The editor and I debated it also. It's not officially a symbol, if you look at it that way. It is, in a way, a symbol of the Constitution. You can't take go to court based on what the preamble said will give me. It is a symbolic of everything else we have written in the Constitution. And I think one of the main reasons that it stayed fresh in my head was CAA protests.
But it became a symbol beyond the Constitution. At some level who would have thought that you will have lawyers and in courts all over, in Shaheen Bagh and everywhere people read out the preamble? And there's also a personal reason. At that point of time I was part of the protests and I started singing the preamble in other languages.
So I sang in Malayalam, I sang in Tamil, I sang in Kannada. Three languages I've sung it. I've also sung it in Hindi. And that's when, in fact, they touched me even more. So maybe that connection with. So that symbol of what it did to me in some way was also a reason why I chose it. But I think it has become symbolic of our republic. And the book kind of recognises that. I think at some level.

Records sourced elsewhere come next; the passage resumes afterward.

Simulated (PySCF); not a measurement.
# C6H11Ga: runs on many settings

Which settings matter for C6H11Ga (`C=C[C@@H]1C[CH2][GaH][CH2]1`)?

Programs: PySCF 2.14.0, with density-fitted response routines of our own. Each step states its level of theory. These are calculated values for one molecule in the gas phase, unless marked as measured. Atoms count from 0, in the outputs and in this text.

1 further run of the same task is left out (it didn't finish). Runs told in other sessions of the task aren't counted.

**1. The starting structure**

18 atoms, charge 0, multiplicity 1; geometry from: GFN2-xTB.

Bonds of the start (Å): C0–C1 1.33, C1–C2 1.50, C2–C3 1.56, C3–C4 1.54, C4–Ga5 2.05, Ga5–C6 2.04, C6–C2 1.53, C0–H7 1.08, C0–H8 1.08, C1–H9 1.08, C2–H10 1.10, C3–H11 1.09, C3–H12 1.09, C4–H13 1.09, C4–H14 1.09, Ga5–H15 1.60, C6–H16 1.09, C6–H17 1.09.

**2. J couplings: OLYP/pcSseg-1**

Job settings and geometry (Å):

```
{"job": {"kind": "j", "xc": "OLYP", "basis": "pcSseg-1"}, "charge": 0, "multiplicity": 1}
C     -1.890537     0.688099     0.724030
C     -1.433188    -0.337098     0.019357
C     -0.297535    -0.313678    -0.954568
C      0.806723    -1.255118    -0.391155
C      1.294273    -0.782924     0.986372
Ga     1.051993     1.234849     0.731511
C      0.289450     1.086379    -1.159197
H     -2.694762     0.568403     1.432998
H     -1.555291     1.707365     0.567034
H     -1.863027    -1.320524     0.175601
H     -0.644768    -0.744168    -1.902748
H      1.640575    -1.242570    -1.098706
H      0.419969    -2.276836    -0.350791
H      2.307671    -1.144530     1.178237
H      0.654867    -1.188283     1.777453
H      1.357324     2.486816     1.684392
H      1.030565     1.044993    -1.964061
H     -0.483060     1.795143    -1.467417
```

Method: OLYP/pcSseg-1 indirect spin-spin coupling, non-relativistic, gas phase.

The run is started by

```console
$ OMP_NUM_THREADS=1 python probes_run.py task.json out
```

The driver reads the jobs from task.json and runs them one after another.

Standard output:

India of Gandhi's imagination was an awakening of everyone where those in power could be made to understand the unethical nature of their presence through non violent means. Where does India of today stand on that scale? Will we ever reach there or are we too far away from that dream to be realised?
The India of today is an India of arrogance being legitimised. It's not just arrogance being displayed, it's arrogance being legitimised, violence being legitimised, abuse being legitimised, lies being legitimised, manipulation being legitimised. I'm using a lot of negative words here, I know, but that's how I feel that all this has become normalised today. And that's definitely not just the India.
It's not India that you and I want, right? India can't be a country where just the story of one set of people is constantly told in the manner that they want to manipulate. It can't be right.
So I think always what is a healthy society? Always wonder what's a healthy society? I always think that in society there should be tension, so say both of us are holding it tight. So both of us are like saying different things. But that tension is a fairly robust and fairly equal society. If one side does not have tension, there's no. Today we don't even have a string because every one of us are scared to speak. We are measuring our words, measuring our thoughts. Forget about words, measuring our thoughts. So we are very, very, very far.
And I think we are also to blame for the situation. The fact is we did not address hierarchical violence and hierarchical oppression in our society which has been systemic for generations in a more effective manner. Laws are not enough. Cultural transformation of society has to go beyond saying I have a Constitution that gives people rights.
So but what did we do for that? I think we did nothing. I know I'm being very harsh.
Systematically we have not done enough. To, to develop a culture of democratic living, culture of equity and equality and justice and fraternity. We've not developed that, which is why we are where we are today. Which is why we can't even think of self realisation that Gandhi wanted.